Alastair and I have been doing some thinking about servo loops, noise and readout schemes. Below is a simple servo diagram which highlights (most of) the important players.

Blocks:
P (plant): The cavity response in W/Hz (this contains the mixer demod and LPF implicitly). Really, P1 = P2.
D (diode): PD response in V/W. P and D are split up in this case so that we can add in shot noise in watts between them. Ideally, D1 = D2.
F (filter): the PDH box gains in V/V
A (actuator): the gains of the laser PZT (1) and AOM (2) in Hz/V.
Inputs:
δL: Laser frequency noise in Hz. This includes noise in the laser itself as well as mechanical noise in the beam path before the beamsplitter. Common to both loops.
δ1,2: Frequency noise imparted by mechanical effects between the beamsplitter and the cavity input mirror in the CCW and CW paths, respectively. Includes VCO frequency noise for CW beam. This noise is differential.
δc: Cavity noise from mirror motion in Hz. Common mode.
S: Unidirectional Sagnac frequency shift. Anti-common mode in the sense that its value in one loop is opposite that in the other. This is added in with δc because it is manifest as an apparent cavity length change.
SN1,2: Shot noise on REFL photodiodes in W. Differential.
Signals:
δV1,2: Error signals input into the PDH boxes. The loops act to minimize these.

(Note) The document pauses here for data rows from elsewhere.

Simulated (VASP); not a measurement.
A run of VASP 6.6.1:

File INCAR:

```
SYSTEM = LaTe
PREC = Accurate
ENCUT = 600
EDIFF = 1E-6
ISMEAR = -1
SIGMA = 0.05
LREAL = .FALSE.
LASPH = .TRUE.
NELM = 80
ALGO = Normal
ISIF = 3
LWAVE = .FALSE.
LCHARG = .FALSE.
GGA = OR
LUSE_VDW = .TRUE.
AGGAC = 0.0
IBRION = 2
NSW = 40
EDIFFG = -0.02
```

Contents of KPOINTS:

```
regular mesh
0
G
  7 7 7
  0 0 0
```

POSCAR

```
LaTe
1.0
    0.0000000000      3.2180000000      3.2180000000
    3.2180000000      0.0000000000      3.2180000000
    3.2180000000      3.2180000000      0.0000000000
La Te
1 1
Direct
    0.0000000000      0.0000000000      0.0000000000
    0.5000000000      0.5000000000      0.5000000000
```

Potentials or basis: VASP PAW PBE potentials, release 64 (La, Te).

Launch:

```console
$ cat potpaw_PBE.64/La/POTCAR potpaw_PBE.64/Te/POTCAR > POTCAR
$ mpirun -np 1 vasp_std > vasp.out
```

ER: The gyro signal in the reflection sensing scheme, which is just the actuation signal to the AOM.
ET: Gyro signal in the transmission sensing scheme. Mixer shown represents optical demod, have to include phaselock loop for electrical demod and frequency shift readout… working on this.
Conclusions that can be drawn so far:
ER is easy to read out, but contains extra noise. The signal fed from the CCW loop to the CW loop (this is just the laser PZT acting on the common laser) suppresses δL and δc, and it adds half the total Sagnac signal, S. However, it also imparts the shot noise of REFL CCW (SN1) and the CCW precavity frequency noise δ1. This means that ER is proportional to [2S + δ2 - δ1 + (1/P2)(SN2 - SN1)], that is, signal + differential precavity noise + differential shot noise suppressed by the cavity finesse.
In the transmission sensing scheme, the optical signals are combined after they have interacted with the input optics, and their differential noise is suppressed by the CW loop gain. They contain the frequency fluctuations required to stay matched to the cavity (-δc), but this noise is common mode and is rejected by the CMRR of the transmission demod. The only noise in the transmission scheme is thus the REFL shot noise suppressed by the cavity finesse as well as any other frequency noise occurring after the cavity mirrors (vibrations in the MZ, noise in the PLL VCO, and shot noise on the TRANS PDs, which is suppressed by a factor of f). If these can be attenuated to better than the junk at the input side, then we're better off in transmission.
Other notes: There is an additional nose source from phase modulation of the REFL signal (beat between leakage beam and SBs) caused by the mirrors on the way back through the faradays. These come in where SN does. Assuming small δϕ (which we can do because the mirrors are only moving a very small fraction of the beat wavelength), the resultant power fluctuation is second order in δϕ. Numbers coming soon but we think this can be ignored.
As far as the physical experiment is concerned, our next step is to monitor δV1 and adjust the CCW loop to minimize noise therein. The quieter this is, the better the common mode rejection. Then we can worry about gyro signals and sensitivity curves.